Who doesn’t love an easy delicious recipe? Me! Lasagna rolls are super easy, low calorie, compared to the fatty cheese version, versatile and scrumptious. Gluten free noodles or not can be a little tricky to cook without them falling apart. If they tear or fall apart, who cares, no one will notice. Roll them up and voilà, beautiful! This is a fresh light lasagna recipe that won’t have you feeling weighted down. Eat-up!
This recipe was created when I was delivered this beautiful box of fresh fruits and vegetables from The Produce Box. I started by diving in, grabbing the zucchini and got to work. Roasted or grilled zucchini is delicious, so I started there. Quick and easy was part of the plan and whats easier than a one-dish meal? Not much. There you go, lasagna with a twist, roll it up.
The romaine lettuce, cucumber, tomatoes, and strawberries were made into a delicious side salad to accompany the rolls. I didn’t forget the fresh string beans, washed them and ate them while I cooked! Pretty much used the whole damn box. Only three of us mind you, besides the dogs, we have plenty of leftovers! Bummer! Not!

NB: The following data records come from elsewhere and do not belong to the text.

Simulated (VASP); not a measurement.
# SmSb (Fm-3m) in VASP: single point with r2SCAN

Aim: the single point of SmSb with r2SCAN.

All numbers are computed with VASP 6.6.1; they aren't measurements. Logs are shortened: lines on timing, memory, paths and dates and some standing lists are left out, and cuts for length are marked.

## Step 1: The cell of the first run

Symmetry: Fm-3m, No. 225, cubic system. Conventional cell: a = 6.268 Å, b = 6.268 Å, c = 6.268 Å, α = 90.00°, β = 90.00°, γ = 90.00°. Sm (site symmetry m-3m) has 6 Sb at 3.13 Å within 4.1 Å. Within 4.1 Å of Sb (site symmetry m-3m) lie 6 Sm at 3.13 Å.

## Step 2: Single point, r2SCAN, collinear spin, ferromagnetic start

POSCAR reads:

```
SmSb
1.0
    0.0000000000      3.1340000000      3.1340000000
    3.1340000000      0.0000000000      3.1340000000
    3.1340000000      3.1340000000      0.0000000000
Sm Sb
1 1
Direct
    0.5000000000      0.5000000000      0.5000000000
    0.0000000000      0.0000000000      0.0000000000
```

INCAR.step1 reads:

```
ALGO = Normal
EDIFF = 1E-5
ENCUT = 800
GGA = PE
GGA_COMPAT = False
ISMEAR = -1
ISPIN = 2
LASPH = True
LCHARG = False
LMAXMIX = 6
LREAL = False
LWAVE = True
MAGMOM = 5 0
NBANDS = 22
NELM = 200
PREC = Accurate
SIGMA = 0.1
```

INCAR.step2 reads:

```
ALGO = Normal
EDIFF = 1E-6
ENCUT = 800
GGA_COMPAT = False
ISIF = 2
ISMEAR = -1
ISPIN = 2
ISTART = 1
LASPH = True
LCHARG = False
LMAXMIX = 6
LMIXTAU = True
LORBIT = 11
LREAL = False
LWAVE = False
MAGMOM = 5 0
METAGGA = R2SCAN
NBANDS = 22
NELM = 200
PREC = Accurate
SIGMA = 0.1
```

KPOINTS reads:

Roasting or grilling the zucchini is the best way to bring out the flavors while softening them to bend into a roll. All four zucchini are needed for this recipe. Unfortunately, I figured that out while preparing the rolls, I ran out, had to stop, and roast more. Note to self; more is better! Whats the down side, leftovers, extra to munch on? Live and learn.
The tofu basil paste is smooth and savory. If basil is your thing, use more than 1/2 a cup. Tofu itself can be a bit tasteless. What determines the complexity of flavors to a tofu dish? The herbs and spices. The fresh herbs and spices in the tofu will satiate your palette while filling you with the essence Italy. Okay, okay, that might be a stretch. But the amazing fresh flavors of this recipe will have you wanting more. And wondering, did it ever really need cheese? Have seconds!
Lasagna rolls that are crazy easy, vegan, gluten free, versatile, low calorie, and scrumptious. Look no further. Voilà, a sure winner! veganglutenfreelife.com/veganglutenfreelasagnaroll
- 4 green or yellow zucchini
- 1 container firm tofu, drained
- 1/2-1 cup fresh basil
- 1/2 cup nutritional yeast
- 1 tbsp dried parsley
- 1 tsp dried oregano
- 1/2 tsp salt, optional
- 32 oz. pasta sauce
- 1 package lasagna noodles, gluten free if preferred
- 4 cups baby spinach, or baby kale
Preheat oven to 425 degrees.
Cook noodles until slightly soft and bendable, al dente. Place on flat surface, cover with a clean damp dish cloth and set aside.
Thinly slice zucchini, spray lightly with olive oil, sprinkle with Italian seasonings and roast for 25 minutes or until zucchini can be rolled into lasagna. Don't over cook.
In a food processor add drained tofu, basil, nutritional yeast, parsley, oregano, and salt. Process until smooth.
In 9X12 baking dish spoon pasta sauce, covering the bottom. Approximately 1/2-1 cup.
Start assembling rolls. Layout lasagna noodle spread a generous amount of tofu basil paste covering noodle, 1 slice of zucchini and spinach. Roll noodle and place seam side down in baking dish. Repeat.
Cover rolls with remaining sauce. Add a dollop of tofu basil paste on each roll.
Cover 9X12 baking dish with foil. Cook in preheated 425 degree oven for 25 minutes until cooked thoroughly.
Take out of the oven, let sit for 5 minutes and serve.